Freaky Friday meets Nicholas Sparks in the record-breaking anime Your Name

Already the fourth-highest-grossing film ever in its home country of Japan (trailing Spirited Away, Titanic, and Frozen), the anime romance Your Name boasts a fate-driven appeal that’ll be quite familiar to Americans who love Nicholas Sparks novels and their onscreen adaptations. Initially, the story appears to be a basic Freaky Friday-style body swap, albeit with a slight twist: The people involved don’t know each other at all. One day, Tokyo teenager Taki (voice of Ryûnosuke Kamiki) mysteriously awakens to find his consciousness inhabiting a girl of roughly the same age, Mitsuha (Mone Kamishiraishi), who lives in a rural area some 200 miles away. He spends a confused day struggling to maintain this stranger’s routine, unaware that Mitsuha is making the same effort in his own body. The next day, everything’s back to normal, but the switch keeps happening, seemingly at random. Eventually, they start communicating with each other, leaving messages in Mitsuha’s notebook and on Taki’s smartphone.

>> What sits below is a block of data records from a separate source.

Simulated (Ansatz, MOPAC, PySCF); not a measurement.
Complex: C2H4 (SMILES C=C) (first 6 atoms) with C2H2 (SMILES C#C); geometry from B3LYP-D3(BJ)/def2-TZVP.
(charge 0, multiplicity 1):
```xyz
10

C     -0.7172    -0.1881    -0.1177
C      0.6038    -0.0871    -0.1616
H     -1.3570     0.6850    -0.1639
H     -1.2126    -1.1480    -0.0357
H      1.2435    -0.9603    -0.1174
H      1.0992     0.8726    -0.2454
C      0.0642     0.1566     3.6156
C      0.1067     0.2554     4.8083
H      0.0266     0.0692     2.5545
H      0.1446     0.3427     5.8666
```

That synopsis constitutes roughly the first half of Your Name, which takes an unexpected turn shortly thereafter. The surprise lies not merely in what happens next, but in the way that this new direction abandons ideas that writer-director Makoto Shinkai had seemed to be carefully developing in favor of something else entirely. The film’s body-swapping setup foregrounds questions of identity, beginning with the way that both teens react to their new, temporary genders; Taki-as-Mitsuha spends so much time feeling up his own breasts, for example, that it becomes a running gag. Meanwhile, Mitsuha-as-Taki starts flirting heavily with a slightly older female co-worker (Masami Nagasawa) at the restaurant where Taki works, and it really looks as if Mitsuha herself is smitten, rather than merely doing Taki a favor while she’s in control of his actions. The stage is clearly set for these characters to apply what they’ve learned as each other to their own lives, in the grand tradition of this very specific subgenre.

That’s not Shinkai’s plan, however. Instead, Your Name abruptly shifts gears into a more Sparks-like vein, creating an urgent scenario in which one of the characters has to traverse both time and space to save the other’s life, as well as create a circumstance in which the two can finally meet in their own bodies. This doesn’t make a whole lot of emotional sense, as Taki and Mitsuha don’t know each other, except through their notes (which, from what we see, are strictly practical: do this, don’t do that); no real foundation exists for the date with destiny that takes over the movie’s second half. There’s admittedly a certain pleasure in the deft fake-out that Shinkai executes here—most viewers will automatically make an assumption that’s ultimately proven wrong—but it comes at the cost of overall narrative incoherence.

Thankfully, Your Name is consistently gorgeous to look at, marrying traditional anime character design to stunning, not-quite-photorealistic backdrops (an integration that works much more smoothly here than it did in Pixar’s The Good Dinosaur, perhaps simply because cartoon humans clash less with a credible environment than do talking animals). Shinkai and his team play with depth of field more than one usually sees in traditional animation, sometimes including both foreground and background objects that are out of focus; the film was reportedly created via initial hand-drawn images that were subsequently scanned and digitally augmented, and the resulting look, while certainly familiar to anime fans, is also pleasingly distinct. If Shinkai can eventually pull off the same neat trick as a screenwriter, cinephiles will surely remember his name.

Note: Although we reviewed the subtitled version, Funimation Films is releasing a dubbed version in some theaters. Remarkably, the English-language voice cast does not feature any big Hollywood stars.